A typical New York fan response to a team’s blunder. But here is the difference: The team, New York City Football Club, hadn’t played a game yet. Not just this season. Ever.

“It’s a very good sign,” said Tom Glick, N.Y.C.F.C.’s president, “to have this level of passion at this point in our development.”

Mr. Glick may be making lemonade out of lemons, but he has good reason to be optimistic. New York City F.C., an expansion club in Major League Soccer, will play its first regular-season match on March 8 and its first home match, at Yankee Stadium, on March 15. It has already sold 14,000 season tickets, Mr. Glick said, and has a fan base rabid enough to get extravagantly upset over things that haven’t happened yet.
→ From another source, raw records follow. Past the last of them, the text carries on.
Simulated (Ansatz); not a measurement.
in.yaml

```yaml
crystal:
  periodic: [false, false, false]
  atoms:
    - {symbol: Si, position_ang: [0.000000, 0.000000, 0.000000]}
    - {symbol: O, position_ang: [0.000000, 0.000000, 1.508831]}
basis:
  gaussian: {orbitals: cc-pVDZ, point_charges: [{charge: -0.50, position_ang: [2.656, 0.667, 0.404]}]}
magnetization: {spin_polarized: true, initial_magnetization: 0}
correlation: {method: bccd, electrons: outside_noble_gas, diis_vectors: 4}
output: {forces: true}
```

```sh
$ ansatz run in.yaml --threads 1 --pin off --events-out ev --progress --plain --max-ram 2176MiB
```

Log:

Red Bulls supporters in Montreal in 2013. Credit Matthew Kremkau
“New York City has been starved for an M.L.S. team for so long,” said Brian Toto of the Third Rail, an independent N.Y.C.F.C. fan group whose more than 1,600 members paid $30 each to join. “Now we finally have one.”

Yet there is actually another local team, and an equally passionate set of fans — or supporters, as they say in soccer — that would take issue with that statement.

The New York Red Bulls have been playing in the metropolitan area for 20 years, starting as the New York/New Jersey MetroStars in the Meadowlands before changing names and, in 2010, moving to a $200 million soccer stadium in Harrison, N.J. But the league and N.Y.C.F.C. and its fans believe there is room for another team, in the city itself. “We’re excited to have another M.L.S. team in the area,” said Joseph Stetson, a Red Bulls vice president. “It’ll help to raise awareness and coverage of M.L.S. soccer in the area.”